Question

When a long spring is stretched by 2 cm, its potential energy is U. If the spring is stretched by 10 cm, the potential energy stored in it will be:

• A. \(\frac {U}{5}\)
• B. \(5U\)
• C. \(10U\)
• D. \(25U\)

Answer 1

The Correct Option is D

To determine the potential energy stored when a spring is stretched, we can use Hooke's law, which states that the potential energy \( E \) stored in a spring is given by the equation:

E = \frac{1}{2} k x^2

where:

• k is the spring constant, and
• x is the amount of stretch (or compression) from the equilibrium position.

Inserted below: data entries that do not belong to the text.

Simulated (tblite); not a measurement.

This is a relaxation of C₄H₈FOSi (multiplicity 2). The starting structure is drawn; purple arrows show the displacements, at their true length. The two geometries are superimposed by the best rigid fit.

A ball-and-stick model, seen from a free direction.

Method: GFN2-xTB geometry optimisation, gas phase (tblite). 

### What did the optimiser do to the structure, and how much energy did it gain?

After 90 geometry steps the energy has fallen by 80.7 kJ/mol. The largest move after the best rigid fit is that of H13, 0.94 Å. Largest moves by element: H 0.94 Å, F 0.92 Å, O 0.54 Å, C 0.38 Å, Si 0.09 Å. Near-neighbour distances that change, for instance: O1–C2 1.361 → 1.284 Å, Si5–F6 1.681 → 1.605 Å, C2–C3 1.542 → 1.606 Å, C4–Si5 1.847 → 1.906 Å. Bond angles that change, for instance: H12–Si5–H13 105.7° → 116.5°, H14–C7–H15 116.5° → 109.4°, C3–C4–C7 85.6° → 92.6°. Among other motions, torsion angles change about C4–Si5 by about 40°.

We know that when the spring is stretched by 2 cm, the potential energy is \( U \). Thus, for a stretch of 2 cm, we can write:

U = \frac{1}{2} k (2)^2

The formula simplifies to:

U = 2k

Next, if the spring is stretched by 10 cm, the potential energy is:

E' = \frac{1}{2} k (10)^2

This simplifies to:

E' = 50k

To find how \( E' \) relates to \( U \), divide the second equation by the first equation:

\frac{E'}{U} = \frac{50k}{2k} = 25

Therefore:

E' = 25U

Thus, the potential energy stored in the spring when it is stretched by 10 cm is 25U.

Correct Answer: 25U